'It's time for a rewrite': Motion approved to revisit St. Albert naming policy to promote inclusivity
The process St. Albert uses to determine names of landmarks could be changing after city council approved a motion to host public engagement sessions to gather community feedback about landmark names in the municipality.
St. Albert City Council unanimously approved to revisit its municipal naming policy framework and that a public engagement campaign be created to help find suitable suggestions of names not associated with the residential school system to potentially replace landmarks named after Bishop Vital Grandin and others included in the city’s significant names list.
Vital Grandin, a bishop from the Roman Catholic Church who worked and lived in St. Albert, helped administer and design Canada’s residential school system.
According to St. Albert city administration there are an estimated 600 businesses, streets, civic sites, and municipal properties that have “some level” of association with Grandin or the residential school system.

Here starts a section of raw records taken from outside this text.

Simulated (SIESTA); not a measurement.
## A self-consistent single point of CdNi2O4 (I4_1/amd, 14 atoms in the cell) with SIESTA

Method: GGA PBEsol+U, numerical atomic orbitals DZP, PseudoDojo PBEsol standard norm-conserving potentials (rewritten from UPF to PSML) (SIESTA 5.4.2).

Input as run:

Coun. Natalie Joly brought forward the motion to council to initiate conversations about the municipal naming policy and how it can be more inclusive and reflect the diversity of St. Albert.
The naming policy was created to help guide the naming process and framework within the municipality for roads, neighbourhoods, and city-owned properties. The policy helps determine names of people that “reflect St. Albert’s heritage.”
For Joly, the policy is out of date and needs improvements to help ensure names associated with the residential school system are no longer considered but also that any name chosen is truly representative of the community of St. Albert.
She expressed her support to engage the community and consult with them on "what our naming policy looks like."
"Right now, we have a naming policy that was written prior to our, our commitments to these kind of three really aspect of our values, and so it's time for a rewrite," she said. "That's going to, in my opinion, need really kind of thorough consultation, and it's not something that can be done off of someone's desk, and so that's why I like to see it as being a complete project that's really thought out."
Joly said gathering the voices of different St. Albertans through consultation was important since she believed council chambers was not “the right room” to make decisions and that there needed to be engagement from all St. Albertans.
Coun. Wes Broadhead said he supported the idea to host consultation and that any conversation about renaming should be community-driven.
“This is work that needs to be done, whatever the outcome,” Broadhead said. “The outcome comes out of the community consultation.”
The approved motion will use funds from St. Albert’s 2022 budget to cover the costs of consultation and present a business case to undertake revisions or a complete rewrite of the municipal naming policy.
The City of Edmonton removed Grandin’s name from the Government Centre LRT station on June 7. Other jurisdictions across Canada have already changed or signalled their intent to change landmarks named after Grandin.
Contact the Indian Residential School Survivors Society toll-free 1 (800) 721-0066 or 24-hour Crisis Line 1 (866) 925-4419 if you require further emotional support or assistance.
A previous version of this article inaccurately stated Coun. Natalie Joly said during the council meeting that "the best action the city could take is finance consultation and engagement sessions to help drive the process for new name suggestions." CTV News apologizes for the error.